Rory Resigning From the Policy Board Tells You All You Need To Know About His Current Relationship with the Tour

Rory McIlroy has resigned from the PGA TOUR Advisory Board, which our Dan Hauser argues tells you everything about his relationship with Jay Monahan.

There hasn’t been a bigger poster child for the Tour since LIV came on to the scene than Rory Mcllroy. Whether intentional or not, Rory put the Tour on his back for nearly 2 years, even going so far as to answer questions when his own commissioner wouldn’t. 

So, I’m sure it came as a shock to many, if not all, when earlier this week he announced his resignation from the Tour’s Policy Board. While it may have seemed to have come completely out of left field, that announcement tells you all you need to know about Rory’s current relationship with Jay Monahan and the Tour as a whole. 

Yes, Rory is in the process of launching a new golf league. Yes, Rory has a family at home that he wants to spend more time with. But Rory has also been laid out to dry more than once over these last two years, and I’m guessing that had something to do with it too. 

Now, on the heels of the Tour formalizing their deal with the Saudis, a group that Rory very publicly turned down in the early days of LIV, Rory has thrown his hands up and called it quits…and who can really blame him? 

Your feelings about the current state of the men’s game aside, at its core, the Tour is getting into bed with the same entity that they pleaded with their membership not to get involved with. 

Do as I say and not as I do. 

Frankly, I’m surprised we haven’t seen more of the Tour’s most loyal follow Rory out the proverbial door. Jay has lost the room and doesn’t seem to be getting it back, at least not anytime soon. 

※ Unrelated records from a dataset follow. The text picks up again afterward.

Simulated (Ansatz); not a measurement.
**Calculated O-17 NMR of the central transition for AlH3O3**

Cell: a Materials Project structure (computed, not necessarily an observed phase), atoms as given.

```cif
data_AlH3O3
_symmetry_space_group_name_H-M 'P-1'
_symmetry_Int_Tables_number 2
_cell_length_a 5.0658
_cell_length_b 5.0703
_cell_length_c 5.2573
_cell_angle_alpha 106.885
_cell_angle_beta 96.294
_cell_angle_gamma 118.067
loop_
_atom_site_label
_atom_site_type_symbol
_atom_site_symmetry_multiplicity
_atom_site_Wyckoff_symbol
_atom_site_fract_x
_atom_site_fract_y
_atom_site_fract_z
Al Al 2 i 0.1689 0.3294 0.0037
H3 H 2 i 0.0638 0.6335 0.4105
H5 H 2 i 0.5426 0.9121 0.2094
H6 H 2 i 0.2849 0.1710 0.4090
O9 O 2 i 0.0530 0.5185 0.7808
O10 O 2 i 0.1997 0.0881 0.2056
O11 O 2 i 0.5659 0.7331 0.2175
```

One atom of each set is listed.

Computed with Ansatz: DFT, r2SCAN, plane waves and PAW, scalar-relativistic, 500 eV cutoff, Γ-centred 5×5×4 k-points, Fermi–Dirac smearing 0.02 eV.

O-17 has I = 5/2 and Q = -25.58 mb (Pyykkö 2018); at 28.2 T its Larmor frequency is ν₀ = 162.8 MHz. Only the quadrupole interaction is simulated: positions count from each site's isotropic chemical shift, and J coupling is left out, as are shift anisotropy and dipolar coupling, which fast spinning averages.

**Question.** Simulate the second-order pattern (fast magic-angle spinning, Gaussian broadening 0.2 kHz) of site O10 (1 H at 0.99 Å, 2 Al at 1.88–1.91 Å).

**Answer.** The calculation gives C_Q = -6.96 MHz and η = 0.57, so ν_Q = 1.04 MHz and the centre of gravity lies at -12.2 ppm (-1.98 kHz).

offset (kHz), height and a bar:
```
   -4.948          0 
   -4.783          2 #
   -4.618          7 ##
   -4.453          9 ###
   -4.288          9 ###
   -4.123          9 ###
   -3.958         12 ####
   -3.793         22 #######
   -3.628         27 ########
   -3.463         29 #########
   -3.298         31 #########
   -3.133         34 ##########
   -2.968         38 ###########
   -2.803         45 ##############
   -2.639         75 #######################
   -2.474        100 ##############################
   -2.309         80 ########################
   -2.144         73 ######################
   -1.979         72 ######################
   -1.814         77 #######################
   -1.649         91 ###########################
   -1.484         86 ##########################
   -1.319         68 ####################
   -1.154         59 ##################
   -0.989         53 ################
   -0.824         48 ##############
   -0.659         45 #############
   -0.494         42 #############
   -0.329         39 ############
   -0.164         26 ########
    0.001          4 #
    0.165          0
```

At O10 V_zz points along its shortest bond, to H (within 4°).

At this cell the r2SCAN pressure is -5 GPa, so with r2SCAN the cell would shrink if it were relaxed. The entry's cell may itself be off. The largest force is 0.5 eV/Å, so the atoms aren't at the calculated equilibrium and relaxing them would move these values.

Even in his memo to his players announcing that they will have equity in the new, for-profit, arm of the Tour, he referenced questions he addressed to someone in his office and not him directly. The guy can’t get out of his own way. 

Rory decided that his time wasn’t worth it anymore and could be better spent focusing on other things, and that tells you all you need to know about his current relationship with the Tour.